Then the question "Who am I, oh Lord, that you are mindful of me" becomes not one of self-reproach or even of trying to coax oneself into believing that one is acceptable by God. It becomes a question of wonder. The wonder originates with God. I am nothing spectacular, nor are you, per se. There are billions of humans pretty much just like us. And yet the wonder arises because of the One who has made you. His love makes you, in His mind at least, unrepeatable, captivating, priceless, precious.

So accept what He brings you.

Sunday, July 04, 2010

What Does "Poverty" Mean?

One of the things I love about social media like blogs and Facebook is coming across quotations that friends (or strangers) share. I come across several that I like, and every once in a while I come across a treasure that really lends itself to contemplation or further reading.

I came across one such quotation last week, from Lewis Mumford, a 20th century thinker of whom I'd never heard before:

A day spent without the sight or sound of beauty, the contemplation of mystery, or the search of truth or perfection is a poverty-stricken day; and a succession of such days is fatal to human life.
I think this quote struck me for several reasons, but where I plunge my thought most deeply in this short sentence is into the phrase "poverty-stricken day."

Poverty.

I have thought about that word often, but never did so much before encountering the Catholic Church. It was something I noticed quickly when I started attending Mass in Milwaukee; there was much more use of this word poverty than in the churches I had belonged to previously. Regardless of how it was used, I had a hard time getting comfortable with the word, with figuring out how to incorporate this word into my new Catholic vocabulary. I got that there was a spiritual dimension to poverty. But mostly I observed middle class suburbanites talking about the terrible plight of other people -- those in poverty. Something in the equation seemed off. At the time, I was living in what a co-worker had described (with some shock when we had discussed my plans to move there) as poverty-level housing. And I guess it was. But I could afford it, and I loved it there. I've never cared what things look like.

In fact, my whole relationship to economic prosperity has always been rather indifferent. With the possible exception of my time in Japan, where I earned far more money than I was expecting to (I went with the understanding that I was a volunteer receiving room and board), I've never lived with lots of means. But I have felt oftentimes like a material glutton, that I have much more than I need. I spent a short time doing mission work in Jamaica in my young 20s and witnessed families who lived in tin shacks the size of a closet and who drew water whenever the pump happened to be working that week. It was laughable for me to think of my "poverty-level housing" as any sort of deprivation after that.

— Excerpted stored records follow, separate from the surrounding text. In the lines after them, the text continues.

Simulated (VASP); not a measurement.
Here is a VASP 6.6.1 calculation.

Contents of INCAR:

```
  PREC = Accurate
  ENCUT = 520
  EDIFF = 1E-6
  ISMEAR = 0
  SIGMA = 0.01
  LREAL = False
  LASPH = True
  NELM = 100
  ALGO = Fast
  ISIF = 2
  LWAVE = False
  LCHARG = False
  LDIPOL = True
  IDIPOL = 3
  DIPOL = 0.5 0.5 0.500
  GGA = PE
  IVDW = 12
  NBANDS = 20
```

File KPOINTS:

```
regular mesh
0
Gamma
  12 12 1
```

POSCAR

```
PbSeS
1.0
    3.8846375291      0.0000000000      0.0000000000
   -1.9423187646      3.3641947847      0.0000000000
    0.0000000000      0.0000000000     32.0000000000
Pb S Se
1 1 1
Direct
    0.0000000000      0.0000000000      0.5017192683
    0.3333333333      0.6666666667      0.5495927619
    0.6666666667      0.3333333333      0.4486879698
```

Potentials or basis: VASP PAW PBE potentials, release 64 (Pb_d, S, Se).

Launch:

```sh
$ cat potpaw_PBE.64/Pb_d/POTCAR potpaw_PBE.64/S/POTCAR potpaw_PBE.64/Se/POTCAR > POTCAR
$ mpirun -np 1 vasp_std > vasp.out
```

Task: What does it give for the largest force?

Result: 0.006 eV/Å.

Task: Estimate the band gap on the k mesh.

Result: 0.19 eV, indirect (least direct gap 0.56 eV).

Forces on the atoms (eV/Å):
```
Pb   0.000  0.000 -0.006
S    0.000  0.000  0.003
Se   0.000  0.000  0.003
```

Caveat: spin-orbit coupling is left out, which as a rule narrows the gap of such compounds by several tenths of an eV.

Again this idea of poverty comes to mind these days because we've been living without my husband having a job for a couple of months. Lots of families are in this boat right now. It has been useful for me to shift out what truly we need and what we do not. I have struggled in the past with simply shifting into a "get tough" mode where I refuse to need anything. This is a self-martyrdom problem where I think I will make everything better my killing myself off. I see that this stance does not demonstrate trust in God nor respect for His love for me.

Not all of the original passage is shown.